Opposition leader Tony Leon has travelled the length and breadth of South Africa, extolling voters in any language he can muster to embrace change and usher in a new government.
His Democratic Alliance (DA) launched its campaign in Cape Town for the April 14 parliamentary elections with a blistering attack on the ruling African National Congress (ANC) for what Leon said was its failure to deliver on South Africa's young democracy.
To the cheers of hundreds of bussed-in supporters, Leon lambasted the ANC's policies on the country's devastating AIDS epidemic, high crime rate and grinding poverty.
But the DA, while expected to remain the main opposition party, is unlikely to score much above the 10 percent it won in the 1999 election -- a reflection, political analysts say, of the dead end that is opposition politics in modern South Africa.

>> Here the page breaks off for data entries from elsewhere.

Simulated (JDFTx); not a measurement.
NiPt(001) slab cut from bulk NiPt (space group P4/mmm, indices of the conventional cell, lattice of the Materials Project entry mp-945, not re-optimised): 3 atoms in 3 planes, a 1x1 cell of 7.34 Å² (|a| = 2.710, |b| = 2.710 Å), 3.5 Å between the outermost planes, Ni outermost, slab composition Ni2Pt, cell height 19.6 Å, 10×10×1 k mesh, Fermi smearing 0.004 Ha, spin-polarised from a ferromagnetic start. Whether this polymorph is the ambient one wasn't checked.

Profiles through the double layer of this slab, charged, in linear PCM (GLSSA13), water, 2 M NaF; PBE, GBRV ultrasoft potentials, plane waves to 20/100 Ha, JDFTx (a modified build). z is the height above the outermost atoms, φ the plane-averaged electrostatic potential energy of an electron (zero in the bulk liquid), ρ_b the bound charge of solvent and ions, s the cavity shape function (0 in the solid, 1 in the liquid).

President Thabo Mbeki's ANC is tipped to score another resounding victory, allowing him to be inaugurated for a second five-year term on April 27 -- the 10th anniversary of the country's first historic democratic election.
Polls show the former liberation movement that vanquished apartheid white rule and brought international icon Nelson Mandela to power in 1994 may even better its current two-thirds majority.
Traditionally seen as the champion of South Africa's black majority, the ANC can virtually ignore arguments over policy and appeal directly to voters who remain grateful for its leading role in the struggle against white rule, analysts say.
It dismissed a request from Leon for a public debate, saying the president "had better tasks to attend to".
"The state of the opposition is fragmented...there is a lack of strategy, they just seem obsessed with trying to trip up the ANC monolith," said Judith February, a political analyst with the independent pressure group, the Institute for Democracy in South Africa (Idasa).
Opposition parties are embroiled in coalitions and defections.
Of the four largest opposition groups which fought the 1999 election, the New National Party has since formed an alliance with the ANC, and United Democratic Movement members of parliament have flocked to the ANC in droves.
Leon hopes April will be a watershed election, and a move to a "normal" multi-party democracy with a strong alternative challenge for government.
"If we don't do it in this election ... then without in any way being ultra-pessimistic or anything, you have to ask yourself what is the state of multi-party democracy in South Africa 10 years after apartheid," Leon told Reuters.
Opposition parties were being "swallowed up by a gargantuan ANC," he said.
The prospects of change seem dim as the DA continues -- despite an effort to increase colored and black candidates for the election -- to draw the bulk of its support from white voters who account for less than 10 percent of the 45 million population.
There is also a perception that it remains a white party, led by Leon -- a feisty white lawyer who wastes no chance to savage Mbeki and his government.
The ANC now holds 268 of the 400 parliamentary seats up for grabs, thanks to defections from the opposition, and controls all provinces, except KwaZulu-Natal.
The NNP, which won seven percent of national vote in 1999, linked up with the DA with great fanfare in 2000.
The union did not last long, though, and the NNP -- the successor to the former apartheid government nationalists -- shifted to the ANC camp.
The move handed the ANC power in the Western Cape, but Mbeki's party now wants to win the country's second richest province on its own in the coming poll -- leaving doubt as to where its junior partner will fit in after April.
The UDM has been a shell of its former self since it lost more than half of its 14 parliamentary seats to the ANC.
Political tensions are highest between the ANC and the Inkatha Freedom Party (IFP), which has effectively abandoned its cooperation pact with the ruling party to work in a "coalition of change" with the DA.
The relationship between the Zulu-dominated IFP and ANC withered when legislation in 2003 helped the ANC come within a whisker of ousting the IFP from its main political power base of KwaZulu-Natal.
IFP head Mangosuthu Buthelezi says he is not likely to continue to serve as Home Affairs minister, or in any other capacity, in Mbeki's new cabinet.
The rift has raised fears of possible violence in the province which was at the centre of fighting between ANC and IFP supporters that killed some 20,000 people there and elsewhere in the decade before the 1994 poll.
The IFP, which won 34 seats in the 1999 election, is seen increasingly as a regional force and presents no threat to the ANC nationally.
Professor Hennie Kotze of the University of Stellenbosch's Centre for International and Comparative Politics said if voter turnout is high the ANC should win at least a two-thirds majority -- retaining the right to amend the constitution.
"Overall, it is not a very optimistic picture for opposition politics."
He said traditional ANC voters did not like western-style "confrontational" politics, preferring consensus, which left the DA with little hope of considerably expanding its support.